Voice synthesizers for legacy systems are getting harder and harder to find these days. The concept for VIC-VODER is to provide modern-day users, enthusiasts, hobbyists and collectors of vintage computer systems an easy means to take full advantage of all the latest advancements in speech technology, while maintaining a form-factor and interface suitable for legacy systems. Back in the day, low-end units required manual translation of allophones or phonemes from lookup tables in manuals, combined with PEEKs and POKEs, to form words and sentences. Their price was relatively attractive, and they opened up the world of speech to budding developers at home.
The high-end units were primarily designed as assistive technology and were incredibly expensive ($370.00+). These units processed streams of printable ASCII characters and automated the conversion to allophones or phonemes for the synthesizer to reproduce as human speech. They were therefore easier to use, but voice quality still left a lot to be desired. Research into speech technology has continued over the past 30 years, of course, and is much better today.
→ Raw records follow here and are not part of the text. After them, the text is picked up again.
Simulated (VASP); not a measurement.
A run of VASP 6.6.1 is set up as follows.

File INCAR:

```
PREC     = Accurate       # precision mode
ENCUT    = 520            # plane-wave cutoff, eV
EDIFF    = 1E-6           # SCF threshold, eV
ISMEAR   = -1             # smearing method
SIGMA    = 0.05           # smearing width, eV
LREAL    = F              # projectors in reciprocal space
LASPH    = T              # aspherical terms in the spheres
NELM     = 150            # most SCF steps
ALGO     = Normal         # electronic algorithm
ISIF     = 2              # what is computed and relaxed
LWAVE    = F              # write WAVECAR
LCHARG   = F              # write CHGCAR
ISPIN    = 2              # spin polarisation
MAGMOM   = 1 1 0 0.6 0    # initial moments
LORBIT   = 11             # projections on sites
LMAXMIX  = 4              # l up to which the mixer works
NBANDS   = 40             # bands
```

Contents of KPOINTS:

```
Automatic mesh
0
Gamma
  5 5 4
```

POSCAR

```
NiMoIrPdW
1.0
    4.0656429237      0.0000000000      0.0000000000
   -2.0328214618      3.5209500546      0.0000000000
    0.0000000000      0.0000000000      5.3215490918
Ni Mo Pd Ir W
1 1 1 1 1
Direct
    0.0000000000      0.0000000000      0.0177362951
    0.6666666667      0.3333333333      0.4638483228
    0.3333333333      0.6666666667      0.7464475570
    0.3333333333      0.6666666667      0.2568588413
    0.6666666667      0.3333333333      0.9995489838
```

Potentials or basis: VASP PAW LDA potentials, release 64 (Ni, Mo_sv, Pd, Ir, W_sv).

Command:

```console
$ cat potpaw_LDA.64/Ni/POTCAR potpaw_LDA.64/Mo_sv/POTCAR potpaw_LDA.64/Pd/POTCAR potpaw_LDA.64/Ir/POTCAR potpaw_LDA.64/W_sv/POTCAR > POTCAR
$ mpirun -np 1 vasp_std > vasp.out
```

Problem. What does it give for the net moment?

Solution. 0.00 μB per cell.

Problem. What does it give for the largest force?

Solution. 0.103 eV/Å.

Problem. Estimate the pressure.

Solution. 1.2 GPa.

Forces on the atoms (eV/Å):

The inspiration for a modern day Voice Synthesizer for legacy computers began in April, 2013 after the AtariVox+ began shipping for retro-gaming consoles. An early, silicon-based approach was abandoned in May. A second approach began in June that resulted in VIC-VODER.
VIC-VODER only requires your computer to connect to its USER PORT. Nothing else is needed. Everything is contained within the system itself. ...Except for what you want it to say:
1 OPEN 1,2,3,CHR$(10)
2 PRINT#1, "HELLO WORLD"
3 END
|
Now you have the power to say whatever you want. Speaking is as easy as 1, 2, 3. That's VIC-VODER.